Bettis, a finalist for the fifth time, was a burly running back nicknamed The Bus who began a 13-season career by earning Rookie of the Year honors for the Rams. He capped it by winning the 2006 Super Bowl with the Steelers in a game played in his hometown of Detroit.

His 13,662 yards rushing rank fifth in history and he had eight seasons of at least 1,000.

When Brown retired after the 2004 season, he ranked No. 2 in NFL history with 14,934 yards receiving, No. 3 with 1,094 catches, and No. 3 with 100 touchdown catches.

He was the 1987 Heisman Trophy winner at Notre Dame. As a rookie with the Raiders, Brown led the league in kickoff returns, return yards, and average yards per return, and was an All-Pro pick as a kick returner. He earned another All-Pro selection in 1997 at wide receiver.

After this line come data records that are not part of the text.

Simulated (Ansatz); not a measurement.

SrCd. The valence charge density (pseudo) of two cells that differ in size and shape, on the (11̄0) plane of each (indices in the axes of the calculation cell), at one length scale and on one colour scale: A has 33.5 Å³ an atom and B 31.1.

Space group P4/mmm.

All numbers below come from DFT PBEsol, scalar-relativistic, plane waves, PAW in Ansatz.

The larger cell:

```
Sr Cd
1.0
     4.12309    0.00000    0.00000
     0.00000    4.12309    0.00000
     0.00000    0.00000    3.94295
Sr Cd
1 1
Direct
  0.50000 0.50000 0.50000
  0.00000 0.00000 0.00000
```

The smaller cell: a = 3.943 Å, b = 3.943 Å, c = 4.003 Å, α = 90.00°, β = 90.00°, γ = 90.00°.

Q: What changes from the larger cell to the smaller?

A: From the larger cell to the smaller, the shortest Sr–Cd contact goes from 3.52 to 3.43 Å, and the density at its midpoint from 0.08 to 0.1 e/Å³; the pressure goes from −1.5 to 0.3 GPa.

Haley, elected in his 11th year of eligibility, was a defensive end and linebacker for 12 seasons with the 49ers and Cowboys. After entering the league as a fourth-round draft pick in 1986, he wound up as the first player in NFL history to play on five Super Bowl-winning teams.

He finished his career with 100 1-2 sacks and twice was an All-Pro, once at linebacker and once at defensive end.

Shields was a guard for Kansas City from 1993-2006, never missing a game in his 14 seasons. He was a first-team All-Pro three times, a second-team All-Pro four times, and was a member of the NFL’s All-Decade Team of the 2000s.

Polian and Wolf were general managers who built Super Bowl champions. Polian’s Bills and Colts teams reached a total of five Super Bowls, with Indianapolis winning the title in 2007. Wolf’s Packers won the 1997 Super Bowl, then lost in the NFL championship game a year later.

Veterans’ committee nominee Tingelhoff retired in 1978 after starting all 240 games of his career as the center for the Minnesota Vikings.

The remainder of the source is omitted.